Changes Would Save Time, Fuel
The Air Transport Association, the lobbying group for the major
United States Part 121 airlines (passenger and cargo), has long
been the authoritative voice of the airline industry. In the ATA's
latest briefing on the contentious fuel issue, the organization
mentions several potential ATC changes that might lead to time and
The slide begins by praising the 2005 introduction of RVSM as an
example of the sort of procedural improvement that can save gas and
increase system capacity while maintaining an equivalent level of
safety. RVSM, Reduced Vertical
Separation Minimums reduces mandatory vertical separation between
flight levels 290-410 (inclusive) from 2,000 feet to 1,000 feet,
providing a theoretical doubling of traffic throughput.

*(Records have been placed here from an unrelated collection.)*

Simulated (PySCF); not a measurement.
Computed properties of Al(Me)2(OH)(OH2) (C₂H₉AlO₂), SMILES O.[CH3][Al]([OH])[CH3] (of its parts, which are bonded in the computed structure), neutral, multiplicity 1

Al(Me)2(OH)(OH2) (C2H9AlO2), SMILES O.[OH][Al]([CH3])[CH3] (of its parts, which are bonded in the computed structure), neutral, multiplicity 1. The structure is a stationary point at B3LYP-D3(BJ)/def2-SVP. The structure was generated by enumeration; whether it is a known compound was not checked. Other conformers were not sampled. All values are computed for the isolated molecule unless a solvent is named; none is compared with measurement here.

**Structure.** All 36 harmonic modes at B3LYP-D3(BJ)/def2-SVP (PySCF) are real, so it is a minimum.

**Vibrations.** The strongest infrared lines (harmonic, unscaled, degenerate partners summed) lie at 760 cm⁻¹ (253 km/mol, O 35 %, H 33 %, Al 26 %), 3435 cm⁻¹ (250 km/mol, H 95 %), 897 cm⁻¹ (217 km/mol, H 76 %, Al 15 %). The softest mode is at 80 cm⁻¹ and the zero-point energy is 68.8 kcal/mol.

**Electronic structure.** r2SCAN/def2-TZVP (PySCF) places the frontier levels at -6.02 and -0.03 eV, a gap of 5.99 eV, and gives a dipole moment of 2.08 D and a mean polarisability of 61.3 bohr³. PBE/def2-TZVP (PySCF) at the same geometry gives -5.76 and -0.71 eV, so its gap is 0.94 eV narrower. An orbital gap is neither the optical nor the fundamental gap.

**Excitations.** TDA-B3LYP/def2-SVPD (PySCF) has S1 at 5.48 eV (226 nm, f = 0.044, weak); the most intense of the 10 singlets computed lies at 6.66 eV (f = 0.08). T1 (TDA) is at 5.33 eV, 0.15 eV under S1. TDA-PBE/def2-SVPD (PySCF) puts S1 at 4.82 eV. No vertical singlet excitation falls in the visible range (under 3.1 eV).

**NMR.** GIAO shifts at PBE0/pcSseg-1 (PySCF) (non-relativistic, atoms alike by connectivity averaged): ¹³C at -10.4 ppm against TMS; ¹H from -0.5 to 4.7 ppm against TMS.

Are there more potential gains to be found in the system? The
ATA thinks so.
Here's ATA's list -- with a little of ATA's expanding text, and
our comments. Due to the amount of information involved, we've
split this into two parts. Yesterday, we examined the
ATA's intent to expand the deployment of RNAV at major airports...
as well as its request the FAA reconsider the current 250-knot
"speed limit" below 10,000 feet MSL.
Today, we look at some of the ways ATA proposes to reduce delays
and holding times -- as well as offering our summary of the
The Wish List
- Provide more timely information to flight crews to increase
opportunity to avoid operating engines when departure delays are in
ANN Take: The biggest cause of departure
delays, of course, is the unrealistic scheduling of ATA member
airlines. If you have six airlines flying to six destinations every
day at six AM, you have to have either 36 runways, or delays. While
we're all in favor of information to all pilots, why shouldn't the
ATA member have to pay for the delays that they impose on other
aircraft -- not to mention, the costs that their peaky preferred
operating mode impose on the system.
We'd rather see takeoff slots at Part 139 airports auctioned.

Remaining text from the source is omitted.